The next day saw a slight drop in fortunes and a closing rate of 12.516, but it wasn’t too much of a worry as we had seen this elsewhere as well. The main thing to bear in mind was that we were still heading the right way.
And this was borne out on Wednesday as the pound pushed a little further and managed to claim a closing rate of 12.623 against the Hong Kong dollar. The dollar didn’t seem to have anything much to fight back with thus far, which gave us hope of another good result by the end of the week.
There was a slight hiccup on Thursday as the pound fell back ever so slightly to 12.618, but it wasn’t enough to unduly worry us. And with just one day to go to round off the week we were hoping that we had already done enough to guarantee a higher rate to close out the week than we had started with.
This was true, thankfully, and we even managed to make things even better by pushing onwards to claim a closing rate on Friday night of 12.659. This meant our total gains for the week were 0.269 – more than we had lost the previous week.
We had lost 0.0271 last time against the New Zealand dollar, but since we had already had three good gains against three of the other currencies we always look at, we were hopeful of doing the same again here.&nbs
p; With a starting point of 2.1900 we were looking for a good start to kick things off.
The best laid plans never go as you want them to however, and by Monday night we were left nursing a loss that left us on 2.1797. That equated to just over a cent less than we had started with, so there was clearly some work to do here if we wanted to achieve a good week here too.

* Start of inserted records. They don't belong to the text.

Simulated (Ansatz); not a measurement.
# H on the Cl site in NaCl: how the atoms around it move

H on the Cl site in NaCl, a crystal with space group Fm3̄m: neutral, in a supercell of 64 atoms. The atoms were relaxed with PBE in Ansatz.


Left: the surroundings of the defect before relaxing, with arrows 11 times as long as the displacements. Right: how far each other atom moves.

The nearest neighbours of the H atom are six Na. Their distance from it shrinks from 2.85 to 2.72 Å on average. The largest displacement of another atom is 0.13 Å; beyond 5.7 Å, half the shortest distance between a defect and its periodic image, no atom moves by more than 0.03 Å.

Tuesday sent us firmly back in the right direction though and we finished the day on a more impressive 2.1815 – better than the day before if not better than we had started on. But at least we were heading back the right way again.
And it got better on Wednesday as well, since the pound kept on working hard against the Kiwi dollar and it brought home an exchange rate of 2.1945. But could it do better still?
Thursday brought another blip as it claimed a total of 2.1932 Kiwi dollars, but again the blip was a small one. And the pound seemed to be saving the best for last because on Friday when everyone headed home for a two day break, the pound had closed on 2.2129. This last minute surge gave us another great result for the week with an increase of 0.0229 overall.
So with just the Australian dollar to go we were confident that we could actually make it five good results out of five. An increase in the standing of the British pound might not appeal to everyone, but if that is what you are looking for you would be pretty happy so far this week.
The Aussie dollar gave us a starting rate of 1.7472 after the pound lost out on some five and a half cents the previous week. By Monday night we had experienced the same losses that we had seen in New Zealand though, with the pound settling to a lower level of 1.7346.
This could simply be a bad start though and indeed Tuesday gave us a better picture and a closing rate of 1.7463. Could we continue in this vein to give us the five out of five good results we were looking for?
Indeed we could. By Wednesday night we were staring at an exchange rate of 1.7582, and although there was a slight fall back to 1.7508 on Thursday it didn’t seem as if much could dissuade the pound from enjoying a successful week. And finally the last rate of the day on Friday was an astounding 1.7645 – giving us an overall increase for the week of 0.0173.
So we had enjoyed one of the best weeks we had seen in quite a while.
Notable events in the world of currency
British pound does well against the Icelandic currency
It was a great week for the pound as it increased its standing against the Icelandic currency too. It moved from 200.898 on Monday evening to 204.215 on Friday evening.
A midweek dip for the Canadian dollar against the US dollar
The Canadian dollar claimed 0.9732 against the US dollar on Monday night before dipping back to 0.9666 midweek. But by Friday night it had gone back up to 0.9743 again.
US dollar gets the better of the Swiss franc
The Swiss franc didn’t have the best week. It was worth 0.9846 US dollars on Monday night, but by Friday it was down to 0.9741.
It’s always worthwhile keeping up with Forex news if you are so minded, and this report from the Reuters website – is a good example of how useful the news can be.
So there we are for another week – and it was a successful one at that. The question now is whether the pound can continue in this vein and have another successful week next time. Needless to say we will be here to find out, so we will see you then.
Wow this was really a good week wasn’t it? I always like to see the pound doing well but sometimes we end up getting some bad news out of the UK which doesn’t do our currency any favours.
I also want to see the pound stay and not get swallowed up by the Euro, so in that respect it will be good to see a few more strong weeks like this. I know it doesn’t always do us good in some ways to have a stronger pound, but we can certainly make more headway without damaging our interests in any way.
I can’t see why a strong pound could be a bad thing. I suppose it can be to some people but surely everyone in the UK would benefit from it? Maybe it has something to do with whether you are interested in other currencies or not. I mean if you are going on holiday you want your money to go as far as possible. But if you want people to come here then it might not always work the same way.
As far as I am concerned though the more I can get for my money the better.
I’m not sure whether a strong pound is a good thing or not to be honest. I agree with the person who said about a strong exchange rate when you go on holiday though, and really that is the most important thing as far as I am concerned.
I know at the moment the pound is dipping against the US dollar again – in fact it has gone lower than it has for a while now. But it all depends on what you want to get out of it. I suppose if you are investing in currencies it all depends on which ones you have bought.